Quest for Stars / Challenger Center / CSE
The shuttle Endeavour leaves behind an arcing plume of exhaust in this picture, captured on Monday by the Senatobia-1 balloon from an altitude of 64,000 feet.
The hundreds of thousands of spectators who turned out to watch the shuttle Endeavour's final launch on Monday could see it for only a matter of seconds before the spaceship plowed through a cloud bank, but a camera-equipped balloon built by students captured plenty of pictures of Endeavour's ascent from 64,000 feet.
The Senatobia-1 balloon experiment — organized by Quest for Stars, the Challenger Center for Space Science Education and the Coalition for Space Exploration — followed up on a similar operation that tracked Discovery's last launch in February. In the picture above, you can see Endeavour's plume of exhaust as the shuttle arcs spaceward.

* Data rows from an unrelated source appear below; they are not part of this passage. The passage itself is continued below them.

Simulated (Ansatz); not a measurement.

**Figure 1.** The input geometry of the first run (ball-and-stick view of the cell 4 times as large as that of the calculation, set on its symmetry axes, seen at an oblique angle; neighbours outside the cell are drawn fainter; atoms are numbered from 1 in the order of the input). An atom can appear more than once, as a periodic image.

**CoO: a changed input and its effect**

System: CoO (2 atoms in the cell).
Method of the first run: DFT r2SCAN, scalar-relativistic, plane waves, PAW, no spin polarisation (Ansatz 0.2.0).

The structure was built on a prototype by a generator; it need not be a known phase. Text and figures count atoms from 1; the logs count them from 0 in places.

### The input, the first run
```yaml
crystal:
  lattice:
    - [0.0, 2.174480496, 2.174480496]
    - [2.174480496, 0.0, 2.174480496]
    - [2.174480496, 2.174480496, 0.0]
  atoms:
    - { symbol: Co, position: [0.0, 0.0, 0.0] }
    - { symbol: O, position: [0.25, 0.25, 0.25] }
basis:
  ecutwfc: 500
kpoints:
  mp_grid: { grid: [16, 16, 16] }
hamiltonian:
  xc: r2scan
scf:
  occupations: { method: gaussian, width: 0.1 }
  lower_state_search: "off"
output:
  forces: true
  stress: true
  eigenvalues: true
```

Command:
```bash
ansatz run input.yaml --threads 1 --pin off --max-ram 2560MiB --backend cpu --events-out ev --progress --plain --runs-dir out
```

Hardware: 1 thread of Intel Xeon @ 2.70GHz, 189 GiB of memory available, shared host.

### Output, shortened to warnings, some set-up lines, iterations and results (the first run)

The balloon was sent up from Beverly Hills, Fla., hours in advance of Endeavour's launch, and took video with an array of high-definition digital cameras as it ascended. Even after the launch pictures were taken, Senatobia-1 continued to rise until it reached an altitude of 95,000 feet. Then the balloon popped and the payload parachuted back to Earth, its location tracked via GPS signals. Searchers found the payload stuck up in a tree in a nursery in Pierson, Fla., 130 miles from the launch site.
"This time we were sitting there waiting for it," Quest for Stars spokesman Bobby Russell told me today.
Senatobia-1 is named after the community in Mississippi that suggested "Endeavour" as the name for NASA's youngest shuttle, which was built as a shuttle fleet replacement after the 1986 Challenger tragedy. Yet another connection to Endeavour was included as part of the balloon payload: a list of signatures from students in Senatobia, wishing a speedy recovery to wounded U.S. Rep. Gabrielle Giffords, the wife of Endeavour commander Mark Kelly.
A shuttle launch costs hundreds of millions of dollars, but Senatobia-1's launch cost much less. "For under five grand you could do basically what we did," Russell said.
He said additional videos and still imagery would be made available via the Quest for Stars website, Twitpic gallery, Facebook page and YouTube page this week. Here's a sample from today, showing the payload's freefall:
Quick video showing the balloon pop and cool shots of the curvature of the earth. Note the shuttle exhaust trail as the payload plummets to the earth.
Next up is a balloon launch from the San Diego area, scheduled for next week, and then comes the big summer project: construction of the "Strato-Shuttle," a balloon-borne unmanned aerial vehicle with a 5- to 6-foot wingspan. The idea is that the balloon rises up to an altitude of more than 120,000 feet, and then releases the UAV to fly back to earth under remote control. Russell is recruiting student interns and plans to test the system in Mojave, Calif. — the same locale where the pros are working on Virgin Galactic's SpaceShipTwo and XCOR Aerospace's Lynx.
"That's the next generation," Russell said.